Monday, August 13, 2012

Church and State in Byzantium, Part Six: The End of Iconoclasm


St. Theodore the Studite (11th-century mosaic from Nea Moni monastery on Chios)



Steven Runciman’s fourth chapter, “The Working Compromise: The Limits of Imperial Control,” chronicles Byzantine Church-State relations from the time of the empress Irene to the Great Schism of 1054. The Empress Irene’s reversal of the iconoclastic policies of her predecessors posed a problem for the traditional Byzantine view of the Emperor as the Viceroy of God: “If a new priest-king were to promulgate a doctrine completely opposed to his predecessors’, there must be something wrong with the priesthood.” Fortunately, Irene was neither a king nor a priest, so the problem could be sidestepped. Since she served at this time only as regent for her son, not as Empress in her own right, she was forced to work through the Church in order to restore the veneration of icons. As a result, the balance of power between the imperial power and the Church was again tipped in the latter’s favor.

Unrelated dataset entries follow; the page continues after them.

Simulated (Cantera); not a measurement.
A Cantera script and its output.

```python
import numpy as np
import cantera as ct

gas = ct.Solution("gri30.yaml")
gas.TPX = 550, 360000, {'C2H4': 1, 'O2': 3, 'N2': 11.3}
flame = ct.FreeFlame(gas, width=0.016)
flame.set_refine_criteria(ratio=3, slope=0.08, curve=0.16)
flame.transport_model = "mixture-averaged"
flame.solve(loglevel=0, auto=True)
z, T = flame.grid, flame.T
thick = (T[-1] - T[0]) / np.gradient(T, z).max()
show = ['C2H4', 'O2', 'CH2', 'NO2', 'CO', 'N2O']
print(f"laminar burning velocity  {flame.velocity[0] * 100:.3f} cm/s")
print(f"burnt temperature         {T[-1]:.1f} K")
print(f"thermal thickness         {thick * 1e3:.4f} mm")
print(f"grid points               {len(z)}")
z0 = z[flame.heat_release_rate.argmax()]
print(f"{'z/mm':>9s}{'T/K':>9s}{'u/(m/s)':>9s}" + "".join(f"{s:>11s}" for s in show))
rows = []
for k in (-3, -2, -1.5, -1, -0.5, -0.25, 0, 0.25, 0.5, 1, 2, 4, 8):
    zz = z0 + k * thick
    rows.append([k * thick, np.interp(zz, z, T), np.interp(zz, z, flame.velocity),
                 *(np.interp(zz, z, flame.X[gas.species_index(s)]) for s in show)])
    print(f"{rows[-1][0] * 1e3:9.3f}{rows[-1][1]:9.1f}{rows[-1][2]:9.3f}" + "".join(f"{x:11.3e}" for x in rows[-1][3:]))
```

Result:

In 814, the recently-crowned Emperor Leo V summoned a group of bishops to the palace to discuss the propriety of icon veneration. When Theodore, abbot of the Studion monastery, perceived that the Emperor’s goal was to restore iconoclasm, he cried out “To you, Emperor, has been entrusted the political government and the army. Look after them, and leave the Church to its shepherds and teachers, as the Apostle ordained.” That Theodore could say this in the imperial presence shows how much influence over the Church that the state had lost: “never before had the ecclesiastical authority of the Emperor been so brusquely challenged to his face.” Leo exiled Theodore and many other pro-icon church officials and reinstituted iconoclasm. But he had to severely persecute iconodules in order to maintain the ban on images, showing that while the Church had not achieved independence from the State, it had nonetheless placed limits on imperial control over it. Leo’s successors moderated his iconoclastic policy as iconoclasm gradually lost the little support it had enjoyed among the populace. Finally, in 843, the Empess Theodora, acting as regent for her son Michael III, summoned a council which brought a permanent end to iconoclasm.